CHICAGO – Sailors representing the Navy's afloat and ashore winners of the 2026 Captain Edward F. Ney Memorial Food Service Awards were formally honored during a Military Foodservice Awards dinner at the Palmer House Hilton Hotel in Chicago, May 15.
“These young men and women represent the best of the best of our society, and now they're being recognized as the best of the best in their craft,” said Rear Adm. Kevin M. Corcoran, deputy commander, Naval Supply Systems Command (NAVSUP). “That is excellence and how this nation was built. That's how this nation sustains itself, and that's how this Navy is going to be the best in the world for a long time.”
Winners included teams from Virginia-class attack submarines USS Iowa (SSN 797), homeported in Groton, Conn., and USS Mississippi (SSN 782), homeported in Pearl Harbor, Hawaii; Arleigh Burke-class guided-missile destroyers USS Nitze (DDG 94), homeported in Norfolk, Va., and USS Decatur (DDG 73), homeported in Pearl Harbor; San Antonio-class amphibious transport dock ships USS Fort Lauderdale (LPD 28), homeported in Norfolk, and USS San Diego (LPD 22), homeported in San Diego; America-class amphibious assault ship USS Makin Island (LHD 8), homeported in San Diego; Nimitz-class aircraft carrier USS George H. W. Bush (CVN 77), homeported in Norfolk; Naval Station Newport, R.I.; Naval Air Station North Island, San Diego; and Commander, Fleet Activities Yokosuka, Japan.
"I feel like this is a shout-out to who's the best within their class, plus it's a good morale boost. It gives each person, down to the cook on watch, motivation," said Culinary Specialist 1st Class Edward Collins, assigned to USS San Diego. "Every position matters, especially when it comes down to cleaning and administration. Everything matters, everything gets inspected, so when someone wins the Ney, it means everyone did their part."

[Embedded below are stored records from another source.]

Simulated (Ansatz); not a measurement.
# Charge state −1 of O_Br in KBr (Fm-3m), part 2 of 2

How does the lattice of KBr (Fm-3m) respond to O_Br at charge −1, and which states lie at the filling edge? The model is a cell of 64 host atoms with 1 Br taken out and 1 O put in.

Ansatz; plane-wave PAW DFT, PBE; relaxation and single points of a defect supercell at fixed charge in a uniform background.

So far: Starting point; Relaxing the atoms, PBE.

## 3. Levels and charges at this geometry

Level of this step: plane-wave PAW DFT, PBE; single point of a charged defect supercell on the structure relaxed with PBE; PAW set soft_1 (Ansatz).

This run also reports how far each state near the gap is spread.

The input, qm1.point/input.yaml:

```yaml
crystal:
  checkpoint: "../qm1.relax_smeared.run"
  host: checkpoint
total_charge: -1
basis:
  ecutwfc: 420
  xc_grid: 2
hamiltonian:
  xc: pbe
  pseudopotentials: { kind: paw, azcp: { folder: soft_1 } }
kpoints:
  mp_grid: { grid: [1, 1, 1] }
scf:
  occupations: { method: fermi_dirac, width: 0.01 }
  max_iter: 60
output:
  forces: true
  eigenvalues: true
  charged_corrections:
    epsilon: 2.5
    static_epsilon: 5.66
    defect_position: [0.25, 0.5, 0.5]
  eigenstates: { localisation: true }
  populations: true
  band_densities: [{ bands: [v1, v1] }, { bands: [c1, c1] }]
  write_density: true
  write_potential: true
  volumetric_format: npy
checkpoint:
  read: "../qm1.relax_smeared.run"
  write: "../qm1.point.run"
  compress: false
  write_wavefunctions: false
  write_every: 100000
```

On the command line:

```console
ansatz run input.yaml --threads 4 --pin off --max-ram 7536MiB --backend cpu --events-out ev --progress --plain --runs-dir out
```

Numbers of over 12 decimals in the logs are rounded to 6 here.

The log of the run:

For Navy culinary teams across the fleet, winning a Ney Award is a significant achievement, recognizing excellence in food quality, professionalism, service, and a commitment to maintain superior standards.
“To ‘think Ney every day’ is to give one hundred percent every day; with sanitation, putting out the best product, being in the storerooms, and making sure inventory is straight. Our records keeper and her ability to keep up with the books and keep everything financially together, is what I think Ney every day means,” said Culinary Specialist 1st Class Don McAdams, assigned to USS Makin Island. “I'm honored to be here. I won the Ney as a junior guy, but I didn't really understand what it meant and the impact it has until now.”
“This shows the junior guys that you can actually win something. With all your effort, putting in a little extra work, you can get some recognition, go someplace you’ve never been, learn new things, and network with others,” said Culinary Specialist 3rd Class Ashley Bass, assigned to Commander, Fleet Activities Yokosuka. “It also brings the community together and shows that being a cook isn't just galley work or work with no gratitude. This event is our thank you for everything we do.”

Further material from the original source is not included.